If Parliament does not adhere to the separation of powers, we as civil society will have no alternative but to rely on the judiciary to assist in fulfilling the legislative function. This is a continuous danger because we are aware the judiciary cannot get involved in policy and can be labelled as politically active and being captured. A position that is not beneficial for our democracy.
Concerns around the electoral bill
Currently, the Parliamentary Committee on Home Affairs is working through the parliamentary recess period to finalise the Electoral Amendment Bill, although progress in resolving several complex issues which seems to be slow. Despite the substantive proposals made by the IEC to remedy faults, several civil society organisations remain deeply concerned that the Bill is still unconstitutional.

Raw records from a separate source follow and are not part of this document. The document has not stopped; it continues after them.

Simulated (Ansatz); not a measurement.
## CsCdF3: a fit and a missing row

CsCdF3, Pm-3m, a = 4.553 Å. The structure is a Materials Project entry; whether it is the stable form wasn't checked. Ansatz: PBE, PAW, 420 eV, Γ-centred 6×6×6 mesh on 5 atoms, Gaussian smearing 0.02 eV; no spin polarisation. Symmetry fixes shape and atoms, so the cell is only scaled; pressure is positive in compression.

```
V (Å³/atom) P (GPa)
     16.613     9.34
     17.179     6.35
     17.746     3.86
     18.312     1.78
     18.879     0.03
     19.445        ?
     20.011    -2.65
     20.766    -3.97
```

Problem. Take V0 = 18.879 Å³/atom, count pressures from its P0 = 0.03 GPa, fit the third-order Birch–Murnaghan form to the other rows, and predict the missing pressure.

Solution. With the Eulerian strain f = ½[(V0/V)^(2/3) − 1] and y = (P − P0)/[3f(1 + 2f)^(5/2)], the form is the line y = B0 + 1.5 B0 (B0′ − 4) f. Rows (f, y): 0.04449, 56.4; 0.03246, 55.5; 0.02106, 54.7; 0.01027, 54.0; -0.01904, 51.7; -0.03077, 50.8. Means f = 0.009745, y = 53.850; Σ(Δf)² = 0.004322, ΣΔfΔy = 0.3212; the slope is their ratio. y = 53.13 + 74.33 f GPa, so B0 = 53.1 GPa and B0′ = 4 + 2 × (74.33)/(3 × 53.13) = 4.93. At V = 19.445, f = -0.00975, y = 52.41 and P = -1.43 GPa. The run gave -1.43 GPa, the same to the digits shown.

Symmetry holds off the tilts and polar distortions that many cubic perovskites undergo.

Notwithstanding the progress made by the Committee in several areas, there is a genuine concern that the critical question of meeting the constitutional requirement of proportionality is not receiving proper attention by the Committee. There is also concern that the anticipated timelines for passing the Bill do not allow for any further public consultation, which could be carried out by the National Council of Provinces. This would be deeply problematic, as the Speaker of Parliament, in the April submission to the Constitutional Court, gave this further consultation as one of the primary reasons for seeking the extension of the deadline to pass the legislation needed to give effect to the constitutional right of independent candidates to stand for election in the national and provincial elections.
One of the alarming proposals before the Committee is the requirement for independent candidates to secure signatures equal to half of the quota of votes from the previous election. Requiring more than 20,000 signatures from a single independent or even from small parties is an absurd barrier to entry. This cannot be in the spirit of the court’s ruling to give effect to the rights of individuals to contest elections.
One of the IEC proposals adopted by the Committee is for a second ballot for the National Assembly, effectively turning provinces into giant constituencies where independent candidates may stand. This moves us away from the so-called “minimalist” option and creates a system that nobody wants. Broad sections of society have been calling for some form of constituencies, to create a more meaningful connection and accountability between citizens and their MPs.
In fact, opposition MPs in the Standing Committee acknowledged that a constituency-based system is the preferred electoral system desired by the majority of citizens. It cannot be acceptable that they rely on the fact that it must be held over to the new government post-2024 to make this decision. We cannot be certain that a new government will have the political desire to carry this out. The moment is not post 2024 – the Kairos moment is now.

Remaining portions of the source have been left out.